Semantic Scholar publishes an Open Research Corpus dataset, which currently contains metadata for around 20 million research papers published since 1991.
- Create a DigitalOcean droplet using a "one-click apps" image for Docker on Ubuntu (3GB RAM, $15/month) and attach a 200GB data volume ($20/month).

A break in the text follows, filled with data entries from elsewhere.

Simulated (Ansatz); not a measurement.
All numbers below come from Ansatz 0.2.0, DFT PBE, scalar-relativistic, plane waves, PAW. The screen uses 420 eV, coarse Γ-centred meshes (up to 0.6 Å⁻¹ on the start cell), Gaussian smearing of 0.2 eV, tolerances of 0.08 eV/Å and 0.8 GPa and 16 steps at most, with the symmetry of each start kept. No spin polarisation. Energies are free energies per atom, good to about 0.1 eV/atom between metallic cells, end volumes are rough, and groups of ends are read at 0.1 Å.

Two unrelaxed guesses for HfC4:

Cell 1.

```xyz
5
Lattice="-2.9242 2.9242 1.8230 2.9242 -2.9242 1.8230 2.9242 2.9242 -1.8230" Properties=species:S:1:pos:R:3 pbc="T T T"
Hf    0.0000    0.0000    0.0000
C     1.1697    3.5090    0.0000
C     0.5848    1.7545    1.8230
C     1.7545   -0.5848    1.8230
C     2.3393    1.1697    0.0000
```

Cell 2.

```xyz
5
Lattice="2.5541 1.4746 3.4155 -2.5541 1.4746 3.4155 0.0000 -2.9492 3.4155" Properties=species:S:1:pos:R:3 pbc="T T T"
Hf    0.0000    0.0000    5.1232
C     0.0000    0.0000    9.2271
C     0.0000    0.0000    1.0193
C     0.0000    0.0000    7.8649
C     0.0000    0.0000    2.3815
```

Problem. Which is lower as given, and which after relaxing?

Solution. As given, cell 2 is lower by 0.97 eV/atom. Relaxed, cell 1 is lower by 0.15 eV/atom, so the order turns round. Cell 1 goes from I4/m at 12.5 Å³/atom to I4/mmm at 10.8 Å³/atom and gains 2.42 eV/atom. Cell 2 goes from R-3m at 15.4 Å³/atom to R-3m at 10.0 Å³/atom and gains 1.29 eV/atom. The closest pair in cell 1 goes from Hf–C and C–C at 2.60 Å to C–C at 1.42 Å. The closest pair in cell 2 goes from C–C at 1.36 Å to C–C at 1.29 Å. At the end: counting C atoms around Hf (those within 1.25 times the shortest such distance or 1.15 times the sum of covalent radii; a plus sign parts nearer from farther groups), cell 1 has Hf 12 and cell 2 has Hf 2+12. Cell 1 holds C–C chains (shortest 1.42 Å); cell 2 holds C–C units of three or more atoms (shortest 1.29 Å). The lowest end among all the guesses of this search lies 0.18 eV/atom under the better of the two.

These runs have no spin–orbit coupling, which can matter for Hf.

- SSH into the instance and start an Elasticsearch cluster running in Docker.
- Install esbulk:
VERSION=0.4.8; curl -L https://github.com/miku/esbulk/releases/download/v${VERSION}/esbulk_${VERSION}_amd64.deb -o esbulk.deb && dpkg -i esbulk.deb && rm esbulk.deb
- Fetch, unzip and import the Open Research Corpus dataset (inside the zip archive is a license.txt file and a gzipped, newline-delimited JSON file):
VERSION=2017-10-30; curl -L https://s3-us-west-2.amazonaws.com/ai2-s2-research-public/${VERSION}/papers-${VERSION}.zip -o papers.zip && unzip papers.zip && rm papers.zip && esbulk -index scholar -type paper -id id -verbose -purge -z < papers-${VERSION}.json.gz && rm papers-${VERSION}.json.gz
- While importing, index statistics can be viewed at
http://localhost:9200/scholar/_stats?pretty
- After indexing, optimise the Elasticsearch index by merging into a single segment:
curl -XPOST 'http://localhost:9200/scholar/_forcemerge?max_num_segments=1'
- (recommended) Use
ufw
to prevent external access to the Elasticsearch service and put a web service (e.g. an Express app) in front of it, mapping routes to Elasticsearch queries.